Finding the right gear
This was first posted Oct. 21, 2005.
When pedaling on a DH I’m often in the false (too light or heavy) gear so I thought about how pros do it. Do they plan their shifting, e.g. “before the 5th corner I have to shift to 4th gear?” Or how do they manage to be in the right gear?
Good riders plan ahead. Downshift before you enter the turn, so you’re in the right gear when it’s time to pedal. You want a gear that’s easy to get spinning, but that you can spin for a while before you have shift. Which leads me to …
They have broad powerbands. Look at it this way: If you can turn a hard gear at only 50 rpm, and you can spin that gear all the way to 150 rpm, that means you can triple your speed without having to shift. The wider your effective powerband, the more time you spend in the “right” gear.

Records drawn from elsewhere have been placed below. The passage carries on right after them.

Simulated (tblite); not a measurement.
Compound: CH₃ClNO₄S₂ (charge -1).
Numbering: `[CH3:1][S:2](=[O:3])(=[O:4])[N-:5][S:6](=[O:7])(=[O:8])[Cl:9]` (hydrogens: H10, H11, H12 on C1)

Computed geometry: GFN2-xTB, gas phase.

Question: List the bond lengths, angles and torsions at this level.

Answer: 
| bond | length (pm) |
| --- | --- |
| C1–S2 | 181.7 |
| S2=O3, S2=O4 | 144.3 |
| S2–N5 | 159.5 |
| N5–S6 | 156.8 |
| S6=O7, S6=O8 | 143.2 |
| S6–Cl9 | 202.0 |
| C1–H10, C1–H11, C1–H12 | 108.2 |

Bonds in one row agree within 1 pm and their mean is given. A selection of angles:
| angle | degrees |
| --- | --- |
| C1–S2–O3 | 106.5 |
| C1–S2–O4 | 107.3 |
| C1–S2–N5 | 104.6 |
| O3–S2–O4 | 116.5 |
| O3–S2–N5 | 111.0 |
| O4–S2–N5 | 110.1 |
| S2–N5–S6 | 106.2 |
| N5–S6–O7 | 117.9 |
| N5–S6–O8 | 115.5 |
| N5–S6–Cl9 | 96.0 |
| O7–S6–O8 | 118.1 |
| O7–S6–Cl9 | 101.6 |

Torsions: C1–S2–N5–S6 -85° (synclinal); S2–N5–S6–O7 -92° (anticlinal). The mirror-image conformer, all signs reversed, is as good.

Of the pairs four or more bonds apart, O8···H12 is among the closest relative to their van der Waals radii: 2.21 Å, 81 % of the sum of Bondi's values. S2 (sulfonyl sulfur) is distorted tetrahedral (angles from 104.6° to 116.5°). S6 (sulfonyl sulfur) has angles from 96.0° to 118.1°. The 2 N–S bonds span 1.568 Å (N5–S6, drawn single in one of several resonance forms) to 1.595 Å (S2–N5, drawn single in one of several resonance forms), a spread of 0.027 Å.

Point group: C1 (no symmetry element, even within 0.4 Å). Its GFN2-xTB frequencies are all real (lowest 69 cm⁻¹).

Plan ahead. Get strong. Spin fast.
Hey lee, i bought your book mastering mountain bike skills and its amazing, and i recently bought a downhill bike (a specialized big hit), that came with a marzocchi dj2, which id like to replace. Should i go for the extra stiffness of a dual crown fork along with the extra weight, or try to spend extra on a similar single crown?
I suggest maintaining the same geometry. If you want to change your fork, go for a single crown of similar height but higher quality.
I find pushing big gears hard. So hard in fact that I rarely bother. What’s the quickest way to start pushing bigger gears? My pedaling speed seemed to plateau a few years back and I don’t seem to get any faster just by riding alone. I don’t necessarily want to compete, but I’d like to be faster than my buddies:)
p.s. I read you book a few years ago. Technically I reckon I’m a pretty strong rider these days. You can take a bit of the credit for that.